But there are no fractions, the world is an integer
Like us, and like us it can neither stand wholly apart nor disappear.
When one is young it seems like a very strange and safe place,
But now that I have changed it feels merely odd, cold
And full of interest.
          --John Ashbery, "A Wave"

Sometimes I sense that to put real confidence in my memory I have to get to the end of all rememberings. That seems to say that I forego remembering. And now that strikes me as an accurate description of what it is to have confidence in one's memory.

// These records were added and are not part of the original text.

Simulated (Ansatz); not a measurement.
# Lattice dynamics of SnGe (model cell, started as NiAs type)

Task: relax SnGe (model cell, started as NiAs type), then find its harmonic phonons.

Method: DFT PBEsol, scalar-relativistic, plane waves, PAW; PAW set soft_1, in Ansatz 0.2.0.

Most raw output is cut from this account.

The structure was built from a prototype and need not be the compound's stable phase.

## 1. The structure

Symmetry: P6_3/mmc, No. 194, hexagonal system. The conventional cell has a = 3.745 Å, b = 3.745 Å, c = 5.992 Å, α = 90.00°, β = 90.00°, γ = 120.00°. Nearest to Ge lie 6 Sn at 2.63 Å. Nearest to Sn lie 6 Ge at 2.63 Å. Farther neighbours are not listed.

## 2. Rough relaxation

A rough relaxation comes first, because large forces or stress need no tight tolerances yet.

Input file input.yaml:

          --Stanley Cavell, The Claim of Reason


Tuesday, May 19, 2009
I remember playing on the Moshav with the Moshav kids. Because these memories are visceral rather than visual, I can't easily describe this; outside. Dry sun on dry blond dirt. Running up and down scrabbly hills. The smell of heat, but also the variegation of sun and shadow as it falls on your back and of speed and breath as we ran, found a hiding place, squeezed and stilled into it, ran again. There were teams, so alliances, secrets, the pleasure of coordination, instant kinship. The memory/ies are conflated: I am four. I am nine. I am a stranger, accepted. I am there with Miri, my friend to be from the Old City. The place is full of siblings and purity, yearning, sweet & genuine spirit, and song. I wonder if we got our Shabbos clothes dirty.